The Obama Administration thinks $3.4 million is more than enough for any one individual to accumulate tax free, and said as much in its recent budget proposal. The reasoning behind that is "a worker's total account balance would be limited to the amount needed by a 62-year-old to buy an annuity generating an annual payment of $205,000," according to The Wall Street Journal's Kelly Greene.

The response was predictable outrage, most of which centered on the very obvious point that with entitlement spending already out of control, a top-heavy generational issue with boomers in retirement, and images of a broke Spain and burning Greece, is a disincentive to save really the best course of action?

"Curbing the growth of retirement plans in a nation where 91% have less than $100k saved is insanely ignorant," financial planner Rick Kahler tweeted. 

Unintended consequences are rarely considered when politicians are looking to do good. I hope further reflection will result in this proposal going the same way as the ill-conceived 1099 rule for purchases over $600—which is to say dropped and forgotten.

And let's not forget the options backdating scandals that grew as a direct result from do-gooder attempts to limit CEO pay.

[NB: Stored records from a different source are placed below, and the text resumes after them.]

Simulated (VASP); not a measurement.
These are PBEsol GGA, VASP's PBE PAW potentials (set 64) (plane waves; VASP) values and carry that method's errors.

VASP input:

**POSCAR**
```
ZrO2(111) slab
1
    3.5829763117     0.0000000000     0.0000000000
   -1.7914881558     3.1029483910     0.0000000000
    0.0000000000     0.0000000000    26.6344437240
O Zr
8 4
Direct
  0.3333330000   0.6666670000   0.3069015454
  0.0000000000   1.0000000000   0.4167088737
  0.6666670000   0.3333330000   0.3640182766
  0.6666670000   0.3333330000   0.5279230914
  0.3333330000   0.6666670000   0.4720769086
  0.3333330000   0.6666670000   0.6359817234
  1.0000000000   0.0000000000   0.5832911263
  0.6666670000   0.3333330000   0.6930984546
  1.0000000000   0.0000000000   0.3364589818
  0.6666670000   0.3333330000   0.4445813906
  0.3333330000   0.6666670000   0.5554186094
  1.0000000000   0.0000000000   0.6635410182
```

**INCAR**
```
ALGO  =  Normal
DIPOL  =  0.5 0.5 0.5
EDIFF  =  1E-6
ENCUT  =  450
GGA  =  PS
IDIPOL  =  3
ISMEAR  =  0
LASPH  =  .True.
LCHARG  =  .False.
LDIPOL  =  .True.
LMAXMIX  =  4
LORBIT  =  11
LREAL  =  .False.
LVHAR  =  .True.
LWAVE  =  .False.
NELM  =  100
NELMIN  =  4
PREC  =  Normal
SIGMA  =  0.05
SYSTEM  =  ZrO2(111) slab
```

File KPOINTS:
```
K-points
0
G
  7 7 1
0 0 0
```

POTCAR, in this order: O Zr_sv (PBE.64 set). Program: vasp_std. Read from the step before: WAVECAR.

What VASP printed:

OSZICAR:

But unintended consequences cut both ways, and I was heartened to see advisors already getting to work to use the proposed cap appropriately to their clients' advantages. Social media blew up with back-and-forth over possible estate planning strategies it might afford.

One strategy is "advising your children to fund Roth IRA accounts, on which tax is paid up front and withdrawals are generally tax-free after meeting holding requirements, early in life till they reach the cap, giving their investments more time to grow," WSJ's Greene reported.

A second is setting up a Roth IRA trust to follow another provision of the budget proposal: "emptying inherited accounts within five years of the IRA owner's death. The IRA could be emptied into the trust, and then you could still require your heirs to take withdrawals over a longer period of time, if you'd rather them do that than be hit with a one-time windfall."

It's early in the analysis of the proposal and much will likely change, but for those who fear for the future of the industry, take heart–we'll always have the government's (unintended) help.